Tom Owston has represented the United States as part of the Junior National Rowing team, he has competed in Amsterdam and London, trained and rowed with Olympians. He has been around the sport of crew for more than four decades, and now has the chance to share his knowledge with rowers on the Kenai Peninsula.

The Alaska Midnight Sun Rowing Association hired Owston to be their coach this summer, giving Owston an opportunity to visit Alaska for the first time. He has been in town for about a week, and already can appreciate the scenery. Being from Philadelphia, Owston's eyes have been wide open since the beginning of his journey.

"It's just beautiful, it's amazing," he said. "Driving up here, I thought, ‘wow, that's it, I'm not going to see anything more beautiful than that.'

"Then within an hour or the next day I see something else ..."

Philadelphia is considered the mecca of rowing, much like the Peninsula is said to be the mecca for salmon fishing. Owston has coached at the high school level and will coach at Bryn Mawr College in the fall.

Owston's accolades made him a top candidate for the job, but accolades only go so far. The rest, Owston carries with his demeanor and his approach to coaching. After only being in town for a short time, he is already making an impact.

"He's been a joy and a godsend, a decent, good, mature, well-qualified individual," Judy Demers, a member of the association said. "He's very trusting in us, we have fun with him, he's very flexible. He can just put things together and make things work."

So far, it's been a great fit on both sides.

"The people here are real friendly, they're just so concerned for one another, they're just genuinely nice people," Owston said.

Demers has been rowing for 12 years. She said one of the hardest aspects of rowing is to row with square blades.

"He's got our brand new people rowing square blades, it's a masterful skill, his coaching attests to that," Demers said.

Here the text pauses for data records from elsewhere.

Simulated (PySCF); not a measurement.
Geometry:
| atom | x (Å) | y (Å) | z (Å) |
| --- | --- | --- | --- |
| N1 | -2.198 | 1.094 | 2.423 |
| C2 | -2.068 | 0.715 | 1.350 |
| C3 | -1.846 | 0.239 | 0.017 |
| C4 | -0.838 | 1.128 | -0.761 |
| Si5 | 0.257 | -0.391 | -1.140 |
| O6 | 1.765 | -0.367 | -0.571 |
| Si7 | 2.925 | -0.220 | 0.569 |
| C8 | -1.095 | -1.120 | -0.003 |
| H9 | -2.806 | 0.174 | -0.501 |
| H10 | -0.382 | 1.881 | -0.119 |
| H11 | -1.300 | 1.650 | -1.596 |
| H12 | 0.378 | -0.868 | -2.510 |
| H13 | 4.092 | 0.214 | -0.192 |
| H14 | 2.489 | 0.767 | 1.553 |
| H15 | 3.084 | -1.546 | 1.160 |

Pat Springer-Hann, another rowing veteran, just met Owston the other day and praised the impact he's making thus far.

"He came in to a situation where we had two non-rowers (first-time rowers) and he was able to very quickly break down the stroke and get them doing several strokes in a row," she said. "That was a very positive experience."

Rowing does not just test the body, it tests the brain constantly as well.

"It's such a great way to stay fit, you use all of your muscle groups, you have to use your brain because it's so technical." the 69-year-old Demers said.

Much like other sports, rowing can be used as an outlet, being out on the water on a beautiful day does not hurt either.

"Because of the technique, you have so much to think about. You're not real worried about other things, you're focused on the moment," said Skyview High School cross-country ski coach and music teacher Kent Peterson.

Peterson knows first-hand how much work goes in to rowing. He picked it up last year, but acknowledges his work is never done.

"You don't come out and perfect it in the first year," Peterson said. "You keep working on the same basic things year after year and it gets better and better. I still have a ton to learn."

The association offers multiple classes during the day, for inexperienced and experienced rowers alike. There are races throughout the season that take place at different locations in the state, which is what members of the association train for on a daily basis under Owston's tutelage.

"I've been around the sport for about 45 years, there's just a lot of things I know and take for granted that I can impart in these drills and different things, ways of training," Owston said.

Along with their daily classes, the association holds their Splash-n-Dash event, a chance for the public to come out and participate in the sport. It is being planned for later this summer.

Owston said a rower is never done learning, and it's a sport rowers can do for life.

"It's a life sport because you're sitting and going backwards as fast as you can," Owston said. "It's what we all do isn't it? On the water and off."